Daily Times (Primos, PA)

Eighth planet found in faraway solar system, matching ours

- By Marcia Dunn

CAPE CANAVERAL, FLA. » A record-tying eighth planet has been found in a faraway solar system, matching our own in number.

Even more amazing, machines and not humans made the discovery. NASA joined with Google on Thursday to announce the finding.

This eighth planet orbits the star known as Kepler-90. Like Earth, this new planet, Kepler- 90i, is the third rock from its sun. But it’s much closer to its sun — orbiting in just 14 days — and therefore a scorching 800 degrees Fahrenheit (427 Celsius) at the surface. In fact, all eight planets are scrunched up around this star, orbiting closer than Earth does to our sun.

This is the only eight planet solar system found like ours — so far — tying for the most planets observed around a single star.

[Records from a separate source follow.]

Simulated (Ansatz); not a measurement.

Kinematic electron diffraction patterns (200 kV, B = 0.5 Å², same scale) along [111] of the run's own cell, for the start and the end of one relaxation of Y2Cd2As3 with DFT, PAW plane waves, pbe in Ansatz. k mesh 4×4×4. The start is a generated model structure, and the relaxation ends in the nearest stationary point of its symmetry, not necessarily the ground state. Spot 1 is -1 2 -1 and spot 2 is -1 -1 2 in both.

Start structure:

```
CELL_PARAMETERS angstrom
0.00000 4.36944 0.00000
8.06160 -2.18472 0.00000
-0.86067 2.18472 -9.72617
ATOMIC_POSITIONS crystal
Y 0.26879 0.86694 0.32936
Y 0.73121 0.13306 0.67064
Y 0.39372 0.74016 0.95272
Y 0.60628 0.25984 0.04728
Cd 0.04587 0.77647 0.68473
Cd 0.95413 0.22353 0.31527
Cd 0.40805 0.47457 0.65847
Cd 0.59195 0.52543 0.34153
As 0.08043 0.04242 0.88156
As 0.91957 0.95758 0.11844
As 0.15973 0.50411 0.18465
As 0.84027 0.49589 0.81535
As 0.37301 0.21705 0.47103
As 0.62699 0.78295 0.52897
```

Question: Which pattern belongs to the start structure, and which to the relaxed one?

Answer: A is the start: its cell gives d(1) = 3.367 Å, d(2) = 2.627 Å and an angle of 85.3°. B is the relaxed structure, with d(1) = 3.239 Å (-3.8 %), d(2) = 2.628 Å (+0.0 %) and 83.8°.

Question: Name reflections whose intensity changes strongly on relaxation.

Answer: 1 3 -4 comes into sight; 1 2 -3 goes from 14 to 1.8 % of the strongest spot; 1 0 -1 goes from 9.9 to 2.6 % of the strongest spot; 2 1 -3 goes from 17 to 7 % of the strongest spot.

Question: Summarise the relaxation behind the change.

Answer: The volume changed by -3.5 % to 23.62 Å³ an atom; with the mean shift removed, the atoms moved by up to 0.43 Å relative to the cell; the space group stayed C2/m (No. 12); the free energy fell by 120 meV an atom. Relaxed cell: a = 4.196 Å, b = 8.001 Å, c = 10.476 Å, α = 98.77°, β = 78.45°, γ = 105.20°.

Our solar system had nine planets until Pluto was demoted to a dwarf planet in 2006 by the Internatio­nal Astronomic­al Union, a decision that still stands. Some astronomer­s, however, suspect there could be a large ninth planet out there: an elusive Planet X the size of Neptune but much farther out.

The Kepler-90 system also could have a ninth planet or more, according to the researcher­s. It is 2,545 light-years away; a light-year is 5.8 trillion miles.

Google used data collected by NASA’s keen planet hunter, the Kepler Space Telescope, to develop the machine-learning computer program. It focuses on weak planetary signals — so feeble and numerous it would take humans ages to examine.

While machine learning has been used before in the search for exoplanets — planets beyond our solar system — it’s believed to be the first time an artificial neural network like this has been used to find a new world.